Monday, April 23, 2012

More Media Duplicity

Some of the biggest corporate media owners on the planet are playing a game of “do as I say, not as I do” when it comes to informing the public about who’s behind the political ads we see on TV and hear on radio, and how much they’re paying for the ads.

We’re talking outfits like NBC, USA Today, The Washington Post, the Wall Street Journal, ABC, and dozens of other media owners, large and small.

They’re actively (and expensively) lobbying the Federal Communications Commission against a measure that would require broadcasters to post data about political ads (who paid for the and how much they paid) to an online site that anybody could check.

We’re hearing the usual crap about why this is such a bad idea, from outfits like Disney, which complained about the logistics and burden (oh, the burden!) of putting information about political ads online.  NBC and Fox News told the FCC posting the data online would allow their competitors to get “highly sensitive pricing data.”

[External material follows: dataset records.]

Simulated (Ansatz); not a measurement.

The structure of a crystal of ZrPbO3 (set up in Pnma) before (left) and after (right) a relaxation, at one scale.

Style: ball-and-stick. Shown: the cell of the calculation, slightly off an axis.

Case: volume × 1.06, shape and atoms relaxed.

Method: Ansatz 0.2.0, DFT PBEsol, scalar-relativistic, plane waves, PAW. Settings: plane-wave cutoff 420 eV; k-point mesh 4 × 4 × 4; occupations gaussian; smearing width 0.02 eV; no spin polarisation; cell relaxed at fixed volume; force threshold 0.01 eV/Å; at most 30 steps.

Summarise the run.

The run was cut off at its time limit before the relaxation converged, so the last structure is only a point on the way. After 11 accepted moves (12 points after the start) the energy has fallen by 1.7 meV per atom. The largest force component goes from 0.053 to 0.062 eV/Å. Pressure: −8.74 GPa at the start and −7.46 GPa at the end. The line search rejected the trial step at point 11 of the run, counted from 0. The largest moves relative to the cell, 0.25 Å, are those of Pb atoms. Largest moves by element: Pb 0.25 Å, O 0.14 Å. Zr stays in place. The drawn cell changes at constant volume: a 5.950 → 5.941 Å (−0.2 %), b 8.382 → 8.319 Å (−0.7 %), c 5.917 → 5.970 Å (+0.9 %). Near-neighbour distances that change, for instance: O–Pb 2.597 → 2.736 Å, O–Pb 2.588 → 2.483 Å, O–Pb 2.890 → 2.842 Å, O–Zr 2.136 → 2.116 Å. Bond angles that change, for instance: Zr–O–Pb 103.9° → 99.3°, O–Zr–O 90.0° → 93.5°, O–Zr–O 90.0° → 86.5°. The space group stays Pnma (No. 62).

The FCC already requires broadcasters to keep exact track of such data, but the way the policy reads now is like something out of the 1950’s: the station must make the political ad data available to the public in the station’s “Public File” – a hard copy of every political ad the station sells, to whom it’s sold, how much it cost, and who paid for it.  The Public File is quite literally a file cabinet (or part of a file cabinet) where the station must keep its FCC license, the names of the owners of the station, letters and correspondence from the public about program content, and – all the political ad information, and a bunch of other stuff.   This “Public File” must by law be available for ANY citizen to inspect, at ANY time during regular business hours, without an appointment.

Want to make a broadcast station manager nervous?  Stroll into their lobby and tell the receptionist you’re there to inspect the station’s Public File.

Oh, and that “highly sensitive pricing data” NBC, Disney, and Fox whined about?  Another open secret is that by FCC regulation (since the public owns the airwaves), the station is allowed only to charge the lowest ad rate to any political organization.  “Lowest one-time unit rate”, in the lingo of the broadcasters.  So, those horrid attack ads you see in prime-time every night – political organizations are getting one whale of a bargain on the price, because the station can charge them only the lowest rate they offer.  Everybody else pays higher rates for prime time, but political organizations get the ads, by law, at the lowest price, no matter what time slot they run in.

It’s also no secret that broadcasters and cable TV outlets make a ton of money from political ads, even though they’re sold at the lowest rate.  In 2008, the only thing that kept a significant number of local radio and TV stations from going under in the recession was the revenue from all the political ads that ran.  Here in Wisconsin, political ad revenue is the life-blood of broadcasters, with the recalls accounting for a highly significant part of the station’s income.

Organizations like The Wisconsin Democracy Campaign do yeoman’s work in collecting all the political advertising data from stations, compiling it, and making it available to the public online.

And the organizations that are so quick to send a news crew to some offending politician’s door, to demand transparency in government, and to editorialize about the public’s need to have free access to political information – these are among the loudest voices of those who are lobbying the FCC against implementing a simple and common-sense rule about public access to political ad information.